Platform specific split string?

Question

Platform specific split string?

Closed this issue 6 years ago · 4 comments

If I run the example from the readme I see different output:

Is this expected? I noticed you split by \r\n which is windows-specific I think? Did you test the package on non-windows machines?

Answer 1 · 2018-04-09T18:38:17.000Z

This is not expected and not an issue I was aware of. I do not have a non-windows machine currently to run some local tests like this on.

When I wrote this portion of the code I was not aware of the tokenizers package. It would likely be more robust to use their tokenize_lines function to perform this action.

I will also brainstorm a unit test that would catch this behavior as well. I'm open to ideas for a good way to test this.

Answer 2 · 2018-04-09T18:51:14.000Z

Yes you should add a unit test for this. You can automatically run checks on linux and osx using travis.
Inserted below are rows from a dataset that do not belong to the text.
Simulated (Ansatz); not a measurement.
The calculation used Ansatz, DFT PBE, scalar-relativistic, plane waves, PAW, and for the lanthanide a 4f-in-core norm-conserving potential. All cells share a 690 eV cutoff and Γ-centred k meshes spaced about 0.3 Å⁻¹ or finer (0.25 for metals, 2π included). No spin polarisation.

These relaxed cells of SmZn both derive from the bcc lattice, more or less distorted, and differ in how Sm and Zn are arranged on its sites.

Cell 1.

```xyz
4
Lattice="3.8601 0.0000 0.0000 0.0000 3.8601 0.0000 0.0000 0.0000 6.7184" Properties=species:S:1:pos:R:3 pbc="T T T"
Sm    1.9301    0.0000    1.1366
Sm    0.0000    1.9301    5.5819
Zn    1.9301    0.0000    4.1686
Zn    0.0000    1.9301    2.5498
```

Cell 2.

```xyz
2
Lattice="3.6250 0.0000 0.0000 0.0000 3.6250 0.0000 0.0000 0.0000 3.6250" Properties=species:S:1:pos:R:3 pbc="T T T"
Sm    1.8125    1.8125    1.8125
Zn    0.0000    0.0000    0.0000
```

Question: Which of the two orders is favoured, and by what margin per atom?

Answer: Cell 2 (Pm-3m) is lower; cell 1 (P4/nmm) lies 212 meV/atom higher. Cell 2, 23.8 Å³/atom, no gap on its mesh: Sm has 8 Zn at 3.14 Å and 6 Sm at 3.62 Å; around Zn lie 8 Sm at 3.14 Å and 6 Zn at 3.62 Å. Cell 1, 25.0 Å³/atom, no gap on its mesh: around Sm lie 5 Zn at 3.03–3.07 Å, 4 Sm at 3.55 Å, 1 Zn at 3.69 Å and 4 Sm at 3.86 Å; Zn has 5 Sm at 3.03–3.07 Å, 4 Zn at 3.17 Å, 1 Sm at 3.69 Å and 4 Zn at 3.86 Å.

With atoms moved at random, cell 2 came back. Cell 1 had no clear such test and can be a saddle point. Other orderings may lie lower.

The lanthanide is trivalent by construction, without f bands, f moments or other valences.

Answer 3 · 2018-04-09T19:51:36.000Z

e8d8e90 should fix issue.

Added unit test here to test for literal "\n" characters in result text: test here. Open to other ways to test this behavior.

Answer 4 · 2018-04-10T17:16:25.000Z

OK thanks. BTW you could reduce your dependency weight by calling stringi::stri_split_lines() and stringi::stri_split_boundaries(x, type = "word") directly rather than via tokenizers.